A Childhood Ablaze With Blooms

My childhood - when I wasn't away at school, that is - was literally surrounded by blooming things. They were on all sides. My father had a four-acre market garden, and he did not specialize in vegetables. He - or rather his professional gardener, Walter Ducker, with Father's help - grew dahlias, chrysanthemums, and sweet peas. There were other flowers, but I don't really remember them.

One reason I cannot forget the dahlias was their enormous size relative to me and the dog. We lived, at the peak of the season, in a shadowy green sub-dahlia world, chasing between the rows, the lush exotics towering over us with flowers like hats at Ascot: the poodle-clip pompoms, the spiky petalled cactus dahlias, and, above all, the mop-headed giants.

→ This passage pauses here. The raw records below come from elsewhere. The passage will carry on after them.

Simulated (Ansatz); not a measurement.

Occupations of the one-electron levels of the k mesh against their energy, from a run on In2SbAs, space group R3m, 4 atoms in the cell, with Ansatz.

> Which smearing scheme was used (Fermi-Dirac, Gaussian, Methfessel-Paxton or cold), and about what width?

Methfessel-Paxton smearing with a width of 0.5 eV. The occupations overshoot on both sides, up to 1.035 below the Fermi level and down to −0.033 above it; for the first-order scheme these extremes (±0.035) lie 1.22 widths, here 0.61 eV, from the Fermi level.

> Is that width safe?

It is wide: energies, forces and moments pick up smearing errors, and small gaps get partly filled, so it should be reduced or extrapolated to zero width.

Dahlias come from a rather undistinguished wild origin, but have proved very responsive to horticulture. Breeding has resulted in an extraordinary array of forms and colors, true delphinium blue being about the only color that they can't be made to flaunt. There are deep maroons, clear bright yellow, salmon and apricot, crisp white, a purple-black piebald with white inverted commas, sheer vermilion, cream, and oranges galore. This salad of colors I was certain came from heaven, and I still think so.

We had a large dark shed at the back known as the incubator house. Chicks had been hatched here. Probably before I myself was hatched.

By the time I became conscious of my surroundings, the building was used for a different livestock altogether: buckets and buckets of blooms cut and bunched, ready for market. The sweet peas filled the dark space with incredible perfume. The dahlias and chrysanths had their own unmistakable smells, indelible, acrid. These smells issued from the leaves and stems, as I came to know well when my fingers could be trusted to help with the fiddly disbudding process designed to concentrate a plant's efforts into producing a few prize blooms rather than a multiplicity of small ones.

Disbudding was symbolic, in fact, of the whole perceived point of dahlias and chrysanthemums. The flower, the bloom, was everything. All the plant's other parts and stages were subsidiary to that climax.

When my father retired and we moved south, his all-day, every day hobby was growing plants, and he was exceptionally good at it. So was my mother, on a smaller scale. Their aim was brilliant color, the glory and showiness of blooms: dahlias still, but also begonias, schizanthus (extravagant displays of butterfly flowers), bedding plants like stocks and mesembryanthemum, and, for winter, hyacinths, cyclamen, potted primulas.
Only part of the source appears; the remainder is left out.